In three elegant essays, Achebe seeks to rescue African culture from narratives written about it by Europeans. Looking through the prism of his experiences as a student in English schools in Nigeria, he provides devastating examples of European cultural imperialism. He examines the impact that his novel
Things Fall Apart had on efforts to reclaim Africa's story. And he argues for the importance of writing and living the African experience because, he believes, Africa needs stories told by Africans.
Customer Reviews:
If you like Achebe, or care about indigenous literature.......2004-10-05
Since the book is already well-summarized above, I'll just give my own reaction.

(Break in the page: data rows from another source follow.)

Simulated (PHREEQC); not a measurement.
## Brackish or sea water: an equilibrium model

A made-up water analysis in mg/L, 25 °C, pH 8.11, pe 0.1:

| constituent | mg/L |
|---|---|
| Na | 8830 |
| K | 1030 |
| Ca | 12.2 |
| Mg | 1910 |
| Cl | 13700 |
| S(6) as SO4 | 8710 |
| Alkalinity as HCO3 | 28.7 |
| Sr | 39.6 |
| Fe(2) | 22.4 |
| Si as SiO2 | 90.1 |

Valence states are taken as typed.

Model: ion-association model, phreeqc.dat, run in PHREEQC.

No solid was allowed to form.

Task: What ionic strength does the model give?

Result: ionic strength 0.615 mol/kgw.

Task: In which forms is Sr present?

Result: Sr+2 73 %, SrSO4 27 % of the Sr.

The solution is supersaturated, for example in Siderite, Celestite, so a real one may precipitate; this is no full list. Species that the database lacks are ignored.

I've read a number of Achebe's novels and one essay (the excellent critique of Heart of Darkness) and really enjoyed the "backstage" feeling of hearing the author's first person voice - an insightful and kindly voice. For me, the effect of Achebe's strong positions is heightened by the dignified presentation, and of course by the poignant and funny stories from his own life that he uses to illustrate those positions. As compared to one of my other favorite authors, James Baldwin, Achebe's writing includes less calls to action, and more explanation. For instance, even in his sharp critique of Vidiadhar Naipaul's novels, Achebe's first priority is to shine light on the processes that led to Naipul's failures of vision. I think people who have read Achebe's fiction or essays and liked it, or generally care about literature from an indigenous or "Third World" perspective will really enjoy this short text. Definitely worth the cost, and may be available from the library.
Long Live our blessed Statesman and elder.......2001-11-01
Long live the proud son of Africa and our respected statesman.
Achebe the honest and truthful dispenser of both sides of the story. Colonial griots (to borrow Achebe's words) such as Elspeth Huxley and other apologists have for too long been left alone to justify the dispossession of precious lands and cultures. Until the proud son of Africa made them eat their own words and exposed them for what they are. Dishonest griots deftly laying the groundwork for self-enrichment at the expense of peace loving and decent Human Beings.
Chinua Achebe as exemplified by his few but precious books writes not to make money but only when he must say something useful. Unlike modern day "authors" who are more about money than substance. I have no doubt Achebe can write profound and moving accounts of African and world issues at the rate of one book a day but he chose only to spend his time teaching.
It is obvious why the Nobel Prize went to Wole Soyinka instead of Chinua Achebe. Achebe refuses to write for a "foreign" audience and does not take his marching orders from anybody. He is his own man. Africans and honest people all over the world have in their own ways given Achebe the best prize in the world.
Continuous interest in his worthwhile classics such as Things Fall Apart,The Man of the People,No longer at Ease,Anthills of the Savannah, Morning Yet on Creation Day,Hopes and Impediments and many others.
Home and Exile may be a small book but has enough three pence (from Achebes "somebody knock me down and have three pence!") to liberate nations and individuals from the grip and stench of colonial and racist apologia masquerading as literature.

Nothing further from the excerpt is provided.